Arabic Text in Word and Google Docs

How to format and work with Arabic in your favourite word processor

← Back to Blog
📅 March 15, 2025 ⏱️ 6 min read

Once you’ve typed your Arabic text using an online keyboard, the next step is getting it into your word processing documents looking correct. Both Microsoft Word and Google Docs support Arabic fully, but a few settings make the experience much smoother.

Copying Arabic Text Into Word or Google Docs

Type your Arabic text at keyboard-arabic.org, then click Copy Text. In your Word or Google Doc, place your cursor where you want the text and press Ctrl+V (or Cmd+V on Mac). The Arabic text will paste correctly with Unicode encoding preserved.

Microsoft Word: Setting Right-to-Left Direction

By default, a Word paragraph is left-to-right. When you paste Arabic text, Word should auto-detect the language and switch direction, but if it doesn’t, you can set it manually. Select the Arabic text, then click the Right-to-Left paragraph direction button on the Home tab (it looks like a reversed ¶ symbol). Alternatively, use Ctrl+Shift+R as a shortcut.
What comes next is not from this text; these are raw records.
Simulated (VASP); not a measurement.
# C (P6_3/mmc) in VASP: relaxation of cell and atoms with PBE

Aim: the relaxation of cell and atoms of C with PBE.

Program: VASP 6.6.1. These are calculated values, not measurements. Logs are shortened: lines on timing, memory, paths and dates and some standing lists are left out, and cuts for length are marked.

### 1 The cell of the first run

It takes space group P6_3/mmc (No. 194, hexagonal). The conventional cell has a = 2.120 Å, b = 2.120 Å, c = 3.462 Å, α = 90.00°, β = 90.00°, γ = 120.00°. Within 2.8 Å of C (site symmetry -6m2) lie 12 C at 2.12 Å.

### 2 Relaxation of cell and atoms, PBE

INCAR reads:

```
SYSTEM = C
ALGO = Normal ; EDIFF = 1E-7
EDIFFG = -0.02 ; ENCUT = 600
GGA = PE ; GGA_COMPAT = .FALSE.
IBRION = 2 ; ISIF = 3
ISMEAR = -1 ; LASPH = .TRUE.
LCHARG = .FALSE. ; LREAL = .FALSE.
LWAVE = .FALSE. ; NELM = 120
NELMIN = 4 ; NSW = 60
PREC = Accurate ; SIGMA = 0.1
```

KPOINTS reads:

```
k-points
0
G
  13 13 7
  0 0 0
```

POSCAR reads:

For a whole document, go to Layout → Text Direction or set the document language to Arabic via Review → Language → Set Proofing Language.

Microsoft Word: Arabic Fonts

Most Arabic fonts that come with Windows work well in Word. Recommended options are Times New Roman (which has surprisingly good Arabic coverage for a mixed-script font), Arial, Tahoma, or for a more authentic Arabic feel, Traditional Arabic or Simplified Arabic (both included in Windows). For professional documents, consider downloading Noto Naskh Arabic or Amiri from Google Fonts.

Google Docs: Arabic Support

Google Docs handles Arabic automatically. When you paste Arabic text, it detects the RTL direction and displays it correctly. However, for the full document to be in Arabic layout (including paragraph alignment), go to Format → Paragraph styles → Normal text → Update ‘Normal text’ to match after right-aligning your text, or set the page direction via Format → Text → Right-to-left.

Font Size for Arabic in Documents

Arabic fonts tend to be optically smaller than Latin fonts at the same point size, partly because of the proportion of letters with ascenders/descenders. A common rule of thumb: if your body text is 12pt Latin, use 14pt for Arabic to achieve a similar visual size. Adjust based on the specific font you’re using.

Mixed Arabic and English Documents

When a document contains both Arabic and English text, Word and Google Docs handle bidirectional rendering automatically. Set the dominant language direction to match the majority of your content. Use text direction controls at the paragraph level for individual paragraphs that differ from the document’s default direction.

Printing Arabic Documents

Arabic documents print correctly on any standard printer as long as the font is embedded in the document. In Word, when saving as PDF, use File → Save As → PDF → Options → ISO 19005-1 compliant (PDF/A) to ensure fonts are embedded for maximum compatibility.